In order to achieve the target of reducing emissions by 55% by 2030, the European Commission has proposed that the share of renewable energy in the power mix increases to 40% from 32%. Together with the EU’s 2050 targets for the production of green hydrogen, an electricity-intensive process, this will require new sources of renewable energy. This briefing titled “The EU Renewable Energy Financing Mechanism – Will it Incentivise Investment?” by Clifford Chance looks at the EU Renewable Energy Financing mechanism, which is designed to incentivise and support the development of renewable energy projects, reinforcing cooperation among EU Member States. REGlobal presents an extract from this briefing.
- The EU will introduce a novel renewable energy financing mechanism under which Member States will make voluntary financial contributions to support new RES projects in EU countries interested in hosting such projects.
- The Commission will organize competitive tenders for investment or operating aid if there is sufficient interest on the part of the contributing and host Member States.
- Member States struggling to reach their RES targets but that are able to finance projects in Member States with high RES potential can cover this gap and receive RES statistics increasing their national RES share.
- Member States decide whether they want to participate and under what conditions: contributor countries define volumes and maximum financial contributions, while host countries determine technologies, overall volumes and project sizes.
- The first tender is expected to take place by the end of Q1 2022.

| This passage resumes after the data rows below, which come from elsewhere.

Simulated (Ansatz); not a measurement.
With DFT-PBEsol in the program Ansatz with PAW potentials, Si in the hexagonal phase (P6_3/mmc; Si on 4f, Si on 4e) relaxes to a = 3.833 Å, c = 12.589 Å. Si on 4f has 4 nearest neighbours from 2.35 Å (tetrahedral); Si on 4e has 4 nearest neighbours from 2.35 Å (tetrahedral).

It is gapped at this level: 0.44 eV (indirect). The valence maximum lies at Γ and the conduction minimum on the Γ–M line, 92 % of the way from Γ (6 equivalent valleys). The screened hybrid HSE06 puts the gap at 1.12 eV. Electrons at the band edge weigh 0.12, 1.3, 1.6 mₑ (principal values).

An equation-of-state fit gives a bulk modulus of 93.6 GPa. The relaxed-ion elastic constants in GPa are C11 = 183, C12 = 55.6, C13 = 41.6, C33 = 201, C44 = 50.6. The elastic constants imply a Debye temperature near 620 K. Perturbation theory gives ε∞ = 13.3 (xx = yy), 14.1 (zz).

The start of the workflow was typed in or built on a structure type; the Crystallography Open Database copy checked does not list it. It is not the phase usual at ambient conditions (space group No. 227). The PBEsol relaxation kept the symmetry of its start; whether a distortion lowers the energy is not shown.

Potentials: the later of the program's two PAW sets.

To support renewable energy projects and incentivise the uptake of renewable energy sources (RES) across Europe, the EU has established a novel RES financing mechanism (REFM), under which Member States will make voluntary financial contributions to support new renewable energy projects in EU countries interested in hosting such projects, through competitive tenders for investment or operating aid. Member States participating in the scheme will be able to include part of the statistics from the projects they are financing in their own national renewable energy targets. Host countries will retain the remaining statistics to help meet their targets.
The idea is that a Member State that struggles to reach its RES target, such as Luxembourg or the Netherlands (due to limited space and a high concentration of energy- and emission-intensive industries respectively), but at the same time is able to finance projects in Member States with high RES potential can cover this gap and receive RES statistics increasing its national RES share towards its target.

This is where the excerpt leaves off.